There are some 12 million married couples in Britain, and I am confident that Mrs Coren and I speak for all of them when I say we are flabbergasted at the hysterical adulation currently being lavished on Mr and Mrs Thornewill. We are flummoxed; we are gobsmacked; we are stumped; and, yes, we are not a little gutted. We cannot for the life of us understand what all the fuss is about. Why are Mr and Mrs Thornewill being lionised and feted, simply for becoming the first married couple to walk to the North Pole?

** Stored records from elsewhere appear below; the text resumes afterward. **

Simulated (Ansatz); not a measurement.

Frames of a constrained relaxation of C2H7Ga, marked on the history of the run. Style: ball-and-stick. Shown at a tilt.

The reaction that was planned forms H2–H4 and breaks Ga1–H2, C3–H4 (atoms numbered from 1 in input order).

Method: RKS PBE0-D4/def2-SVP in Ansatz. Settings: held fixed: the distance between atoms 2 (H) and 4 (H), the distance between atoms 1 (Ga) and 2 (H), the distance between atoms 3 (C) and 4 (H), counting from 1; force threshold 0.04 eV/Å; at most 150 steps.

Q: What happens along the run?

What kind of achievement is that? To walk to the North Pole, you point the compass at the horizon and put one foot after the other. There being neither roads nor car, one spouse does not have to read the map while the other spouse drives; there is no risk of yelling, grabbing, chucking maps out of windows while swerving dangerously, or turning this bloody thing round right now and going straight home, it wasn’t my idea to come in the first place. Nor, as night falls, is anybody sitting in the middle of nowhere interrogated as to why they didn’t have the sense to fill up when they had the chance, or invited to explain in words of one syllable why they won’t stop and ask someone the way, since there is no one to ask, unless you speak bear. As for finding mutually satisfactory overnight accommodation, transarctic spouses do not have to run in and out of a dozen hotels to find a room one of them neglected to book in advance, or end up sleeping foetally on the back seat while drunks widdle on their bumpers; transarctic spouses have a folding nylon hotel on their little sled, and when they are tucked up snugly inside it and fancy dinner, they do not go nuts trying to catch the waiter’s eye or ringing a room-service voicemail that never rings back, they simply pop a bubble-pack and chomp on a nourishing pellet that tastes of nothing requiring comment. Neither of them orders a second bottle when they know what it does to them, your father was the same, nor do they engage in stand-up rows about toenails in the bidet or hairs on the soap.

Upon arrival at the North Pole, no married couple will suffer recriminatory disappointment. Of course it is not finished. It is not even started. There is no lying ratbag of a manager to wave a brochure at, there are no rooms better than the one they thought they’d booked, and the swimming pool is a reproachless umpteen miles across, albeit solid. Neither spouse will find the place infuriatingly classier or tackier than the other had led them to believe: the clothes they stand up in will be absolutely perfect, because, if they try to change into anything else, they will not be standing up for much longer, they will turn blue, topple, and snap.

Polar couples do not bicker about what to do during the day, either: shopping, scuba-diving, sightseeing, paragliding, gambling, visiting the doll museum, lying by the pool staring at that woman, I wasn’t staring, and so forth, are unavailable for marital dispute. What polar couples do during the day is walk. They do not even have the option of standing still. If one of them stands still for more than a few seconds, he or she becomes a permanent topographical feature. Nor are they required to argue nightly about whose turn it is to get up at the crack of dawn and bag a lounger: any territorial claims that German couples might have entertained about the Arctic Riviera have so far proved to be atypically muted, and while there must always be a chance that, some day, Herr und Frau Jerry will be sprinting out six months before sun-up to begin oiling one another at minus 60 degrees, it was not, as I understand it, a problem for the Thornewills.

But did this first mould-breaking couple run, as so many of Britain’s other 12 million have run, the risk of holiday boredom? Unlikely: while there are, admittedly, precious few topics of Arctic conversation, all of them white, no couple can manage more than two seconds of speech before tugging their balaclavas back up, lest their lips go solid and chip off. Since most duologue therefore consists of waving mittens about, the likelihood of vacational chat occasioning marital ennui is remote; unless, of course, one of the Thornewills was a semaphore freak.

In short, their chilly stroll was a doddle from start to finish. I was not in the least surprised when Fiona hugged Mike and confided to the phalanx of goggling hacks that ‘the trip has brought us much closer together. I really want to encourage other couples so that they too can achieve their lifetime’s dreams.’ Bang on the money, Mrs Thornewill: look for me and Mrs Coren this very weekend, and you will find us shopping at Sleds ’R’ Us.